Mayor Adams said Wednesday that the city must take further steps to prevent drivers from hitting and injuring school children — the mayor's first public comments on a Streetsblog report that revealed high levels of traffic violence around schools, especially those serving students of color.
"We need to do more," Adams said when asked about Streetsblog's findings at an unrelated news conference in the Bronx. "I'm going to look at that report, see what streets we're talking about, and zero in on those streets."
Adams joined a chorus of lawmakers and advocates calling for city action following Streetsblog's investigation, which showed that rates of car crashes and injuries are far higher near schools than in the rest of the city, especially around schools where most students are poor or children of color. Department of Transportation Commissioner Ydanis Rodriguez offered a similar pledge to do more days after Streetsblog's report and then announced a slew of new street safety projects outside city schools.

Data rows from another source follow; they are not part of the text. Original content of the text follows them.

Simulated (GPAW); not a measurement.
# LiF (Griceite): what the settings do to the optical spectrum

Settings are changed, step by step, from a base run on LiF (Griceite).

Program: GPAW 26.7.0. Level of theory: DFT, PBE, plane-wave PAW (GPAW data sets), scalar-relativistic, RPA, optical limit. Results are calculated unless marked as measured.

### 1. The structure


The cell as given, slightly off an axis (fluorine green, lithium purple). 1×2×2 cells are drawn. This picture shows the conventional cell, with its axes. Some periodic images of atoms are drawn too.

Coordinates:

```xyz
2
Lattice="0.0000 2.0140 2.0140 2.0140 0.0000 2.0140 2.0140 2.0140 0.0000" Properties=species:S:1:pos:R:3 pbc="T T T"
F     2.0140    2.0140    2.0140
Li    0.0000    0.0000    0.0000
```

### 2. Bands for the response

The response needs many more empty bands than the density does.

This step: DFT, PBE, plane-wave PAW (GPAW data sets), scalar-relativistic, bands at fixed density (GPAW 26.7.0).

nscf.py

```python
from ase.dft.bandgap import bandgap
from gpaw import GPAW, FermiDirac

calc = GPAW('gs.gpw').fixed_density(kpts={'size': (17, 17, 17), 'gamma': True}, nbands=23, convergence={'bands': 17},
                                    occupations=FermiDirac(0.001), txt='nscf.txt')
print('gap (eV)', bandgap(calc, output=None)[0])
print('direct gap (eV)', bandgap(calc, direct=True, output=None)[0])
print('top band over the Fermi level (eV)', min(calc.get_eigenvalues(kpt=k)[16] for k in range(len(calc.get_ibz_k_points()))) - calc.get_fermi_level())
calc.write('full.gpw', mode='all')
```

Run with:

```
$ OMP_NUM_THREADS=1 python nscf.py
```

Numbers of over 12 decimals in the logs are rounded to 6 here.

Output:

Adams was short on specifics about what he thinks the city should do to better protect children outside schools. But he touted some projects already under way: the city's plan to retrofit 1,000 dangerous intersections, the state legislature's expansion of the school-zone speed camera program, a safe driving advertising blitz and efforts to educate children about street safety.
But the mayor did not close the door on new city initiatives to tamp down on traffic violence around schools, saying he was open to ideas.
"If there are ideas that you have, that we should be doing ... we listen to all great ideas," Adams said. He added his administration is willing to "sit down and listen, and DOT commissioner will do so as well."
Advocates say the best way to prevent drivers from causing mayhem near schools is simply to prevent them from getting near schools in the first place. Pedestrian-and-bike-only streets are common around schools in cities throughout the world, but New York rarely closes school streets to car traffic.
“When you remove cars, especially the unfettered access of cars, it eliminates the threat, and it makes the conditions safer for our most vulnerable,” Danny Harris, executive director of Transportation Alternatives, told Streetsblog recently. “The question really is whether our leaders are going to prioritize the lives of our kids over the movement and storage of cars.”
City Council members earlier this month called on the city to hire more crossing guards, install more traffic-calming features around schools and close more school streets to car traffic, among other measures.
Streetsblog's investigation into school street safety revealed:
- On school days, streets near schools are more dangerous on average than other city streets. During the 8 a.m. hour, when hundreds of thousands of children stream into 1,600 city-run public schools, there are 57 percent more crashes and 25 percent more injuries per mile on streets near schools than on the city’s other streets.
- Streets are especially dangerous outside schools where most students are poor or children of color. In the 2019 school year, for example, the rate of people injured by drivers on school days was 43 percent higher outside school buildings where a majority of students were brown or Black than outside school buildings with majority-white students.
- Drivers crash nearly 50 times and injure a dozen people near city public schools during the average day when schools are open. That’s a crash every 29 minutes and an injury every two hours. The chaos peaks during the hours when children arrive at school in the morning and leave in the afternoon. At those times, there is a crash near a school every 17 minutes and an injury every 72 minutes.
- Drivers have killed at least 24 children heading to or from school on foot or bike in New York City in the past decade.
- DOT typically makes only modest changes to the design of unsafe school streets — too modest to make much difference, according to current and former DOT officials.
- The NYPD has left its ranks of school crossing guards chronically understaffed, and the guards that are employed face dangerous work conditions for rock-bottom pay.
When asked Wednesday for his thoughts about the demographic disparity in school street safety, Adams acknowledged that “poorer communities … have historically been denied the same level of street redesign.”